Across the supply chain, HS2’s performance continues to beat industry averages for the number of female and BAME employees working on the project, with the supply chain achieving 28% and 18% respectively.
With all three phases of the project now live, and HS2’s journey north beginning, challenge and opportunity come in equal measure. HS2 Ltd has set itself high standards, leading the way in the performance it expects from the 2,500 UK-based businesses engaged in its supply chain. Whilst just shy of the internal targets it set itself, HS2 Ltd’s own performance saw its female workforce reach 37% [40%], whilst the number of BAME employees peaked at 22%* [23%].
Natalie Penrose, Head of Legacy at HS2 said:
“HS2’s construction is gathering pace by the day, and we now have a 25,000-strong workforce spread across more than 350 sites. HS2’s scale brings the reality of our challenge to life, given the white male dominance that has gripped the rail and civil engineering sectors for many years.
“But every challenge brings opportunity, and I’m proud of the huge waves we are making to address national skills shortages, the threat of an ageing workforce in engineering and in attracting more women and BAME candidates into employment on the project.”

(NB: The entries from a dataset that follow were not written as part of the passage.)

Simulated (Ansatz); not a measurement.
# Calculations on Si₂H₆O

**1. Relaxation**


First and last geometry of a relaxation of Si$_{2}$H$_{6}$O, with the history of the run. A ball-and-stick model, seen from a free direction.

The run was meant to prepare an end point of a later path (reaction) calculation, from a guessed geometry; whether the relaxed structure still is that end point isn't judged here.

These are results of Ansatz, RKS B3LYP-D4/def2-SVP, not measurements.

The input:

At the heart of HS2’s drive for change is the growing network of employees who challenge the organisation to achieve excellence. With a collective membership of over 1,650 across eight bespoke networking groups, staff are empowered to share their experiences and expertise on a range of initiatives from gender balance, the inclusion of ethnic minority staff, challenging homophobia, biphobia and transphobia and promoting disability awareness.
Engaging employees in the strategy, policy and decision making processes had driven positive change and key achievements during 2021/2022. On International Disabled People’s Day in December, HS2 launched its accessibility policy and digital accessibility hub, which seek to address the changing needs of disabled employees in the workplace and ensure that staff recognise the adjustments they can make to support their colleagues and the wider workforce.
Learning from others remains a key focus for HS2 in the years ahead and we are proud of the partnerships we are forming with schools, specialist employment support services and charitable groups along the line of route to help us achieve best practice. Our work with SEND schools and specialist schools for the deaf helps us to understand the design changes we can implement to make our stations and trains accessible for all, as we strive to ensure that we build a railway that reflects the diverse needs of the communities it will serve.